By Paul Goble
Ukrainians have been thrilled by the victories of the Ukrainian army over the Russian invaders, but Moscow’s most likely response given the Kremlin’s desire to avoid mobilization could push the conflict into a dangerous new phase, one in which the Russian use of nuclear weapons becomes practically inevitable, Vladimir Pastukhov says.
Its army having lost in the field and its ability to raise more troops limited by fears of the Russian reaction to any mobilization, he says, Moscow is likely to limit new ground attacks and the losses they’d entail but instead seek to inflict maximum pain on Ukrainian civilian targets from the air (kasparov.ru/material.php?id=632392FD73D54§ion_id=50A6C962A3D7C).
Russia could carry out such attacks with minimum risk to its own armed forces, but such attacks on cities would dramatically escalate the number of Ukrainian casualties. That in turn would put new pressure on the West to provide Ukraine with more and more advanced weaponry that Kyiv could use to shoot down Russian planes or even expand attacks on Russian territory.
Valerii Zaluzhnyi, the commander in chief of Ukrainian forces, last month indicated that even if Ukraine recovers all of the occupied territory and forces Russia’s Black Sea fleet to relocate, the threat from Russia will remain, raising the possibility that the elimination of that threat will require moves against targets on Russian territory (ukrinform.ua/rubric-ato/3566162-ak-zabezpeciti-voennu-kampaniu-u-2023-roci-ukrainskij-poglad.html).
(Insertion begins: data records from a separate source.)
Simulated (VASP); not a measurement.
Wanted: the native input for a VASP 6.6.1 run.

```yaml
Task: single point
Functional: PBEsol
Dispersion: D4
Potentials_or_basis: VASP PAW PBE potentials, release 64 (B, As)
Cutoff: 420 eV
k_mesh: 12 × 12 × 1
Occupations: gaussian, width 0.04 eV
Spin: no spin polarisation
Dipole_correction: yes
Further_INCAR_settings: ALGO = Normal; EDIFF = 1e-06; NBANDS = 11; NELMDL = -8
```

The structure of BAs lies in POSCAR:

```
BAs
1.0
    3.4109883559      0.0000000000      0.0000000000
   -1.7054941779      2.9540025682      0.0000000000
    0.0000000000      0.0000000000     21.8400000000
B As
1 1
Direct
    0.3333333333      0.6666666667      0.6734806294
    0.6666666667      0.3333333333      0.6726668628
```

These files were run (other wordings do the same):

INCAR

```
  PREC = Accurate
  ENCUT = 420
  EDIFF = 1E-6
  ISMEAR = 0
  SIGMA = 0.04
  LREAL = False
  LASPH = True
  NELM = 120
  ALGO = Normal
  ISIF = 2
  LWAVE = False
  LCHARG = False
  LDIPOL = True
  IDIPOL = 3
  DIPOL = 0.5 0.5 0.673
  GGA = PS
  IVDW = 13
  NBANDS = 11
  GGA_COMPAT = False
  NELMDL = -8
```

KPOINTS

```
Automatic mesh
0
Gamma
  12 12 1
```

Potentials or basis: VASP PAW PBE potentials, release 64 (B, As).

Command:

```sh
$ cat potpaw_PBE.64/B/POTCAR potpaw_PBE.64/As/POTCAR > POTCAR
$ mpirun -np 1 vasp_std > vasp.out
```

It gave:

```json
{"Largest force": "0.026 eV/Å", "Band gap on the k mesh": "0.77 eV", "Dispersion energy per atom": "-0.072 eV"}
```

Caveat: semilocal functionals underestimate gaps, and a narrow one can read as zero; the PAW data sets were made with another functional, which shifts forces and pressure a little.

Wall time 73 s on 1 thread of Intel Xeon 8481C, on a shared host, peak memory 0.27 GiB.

Because such a course of events will make both Russian mobilization and Moscow’s use of nuclear weapons “practically inevitable,” the London-based analyst says, the West will try to prevent Ukraine from attacking targets on Russian territory. But if it supplies Kyiv with advanced weapons, it may find it difficult to do that.
According to Pastukhov, “we are still at a very early stage of the escalation” of the war in Ukraine “and that in the spring if not sooner, new upheavals await us. These can be avoided only by breaking the sequence described above, an extremely difficult task and one that most likely will require regime change in either Moscow or Kyiv.”